Mosquitoes lullaby my body into disjointed, heat-stroked sleep. Clothing has acquired its own form of accursedness, stiffening in the wake of the naked ministrations of my hands under an infinitude of cold shower streams. Nothing I own has been laundered by anything but my own hands in months. The freshness of these cold, purposeful showers wilts the moment I step out of my towel into the suffocating, chewy humidity.

The heat is dizzying and oppressive, setting itself upon the undoing of effort. It is senseless to move quickly in such a climate, so one resigns oneself to the slowness that marks this gorgeous island nation. Adaptation reigns supreme.

The constant stares and "hello, where are you going? country?" have become as natural as the flocks of house crows that "caw, caw, caw" throughout the day, endemic as pigeons in Trafalgar Square.

My eyes are trained to the dark skins of my countrymen and women, no longer feeling isolated and strange in my whiteness. No, instead, I feel at ease, toting my umbrella everywhere like a proper Sinhalese woman, accompanied by her own personal cloud, blotting out this tiny spot of sun.

Translating for hours and hours today with our wonderful and generous beyond compare friend Pradeep, under his gentle encouragement I began to realize that I was reading Sinhala. Not well, not quickly. But reading it, nonetheless.

Do not misunderstand. This is not an easy country. Nothing is even slightly simple here. It is endlessly complicated, all of it. It is a nation that has been spared the savagery of Western Capitalism because of a long, bloody civil war. The irony is not lost on the World Bank and the IMF, both with their fingerprints all over the aid packages that swept in after the tsunami, determined (with the blessings of the Sri Lanka government) to convert this impoverished coastal paradise into another Maldives resort island, at the expense of the poor fisherfolk.

Confusion reigns supreme, as the reality of each player in this enormous mess of opportunism and dispossession has surfaced. It is ugly, and unfair, but then so are so many of the things in life that we have already accepted as "just life."

Each one of us, with our American passports and our white skin, represents a world of opportunity to these people. We are each considered a one-on-one aid organization, and it is precious and rare to meet anyone who does not ask at some point for some sort of assistance. Not something as tangible as money. That would be too easy. People want jobs, and they want a ticket out of this place.

And they are willing to work harder than anyone to make life easier for those who stay behind.

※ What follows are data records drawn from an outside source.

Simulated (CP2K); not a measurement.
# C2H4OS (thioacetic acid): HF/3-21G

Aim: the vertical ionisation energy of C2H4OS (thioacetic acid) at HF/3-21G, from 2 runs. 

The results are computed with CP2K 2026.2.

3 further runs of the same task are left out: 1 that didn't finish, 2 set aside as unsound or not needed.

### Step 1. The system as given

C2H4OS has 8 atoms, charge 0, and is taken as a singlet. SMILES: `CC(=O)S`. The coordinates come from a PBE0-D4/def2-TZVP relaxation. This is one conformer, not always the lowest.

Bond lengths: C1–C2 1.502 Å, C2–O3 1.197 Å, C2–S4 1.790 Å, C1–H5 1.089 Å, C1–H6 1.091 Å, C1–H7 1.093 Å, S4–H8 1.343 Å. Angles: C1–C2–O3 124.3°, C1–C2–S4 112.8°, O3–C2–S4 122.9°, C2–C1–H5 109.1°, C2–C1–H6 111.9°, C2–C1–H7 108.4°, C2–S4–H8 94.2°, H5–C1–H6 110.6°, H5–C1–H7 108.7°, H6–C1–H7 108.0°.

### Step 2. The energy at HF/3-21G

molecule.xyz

You can never know what opportunity is, until you see entire nations that suffer a complete lack of it. Until you learn to love people who can never see what you've seen and done what you've done, by the simple virtue of unlucky geographic circumstances.

I am beginning to think that the only real sin in life is to do nothing with the opportunity that you have been given by the grace of birth in a prosperous nation.

Then again, the land of opportunity has driven me into the arms of every developing nation I can get to. So what does that say about me? I am either very foolish or very crazy, and quite likely both.

I can live with that. I guess I have to.


amycue said...

I am so glad you are there and not me - you are able to make your surroundings come to life and I feel honored to share them from far-away. Thanks for sharing!

Kathy Hernandez said...

Shortly after our conversation the package you mentioned arrived. It was pretty battered, looked like it had gone through quite a few adventures. Thank you so much for thinking of us as you travel.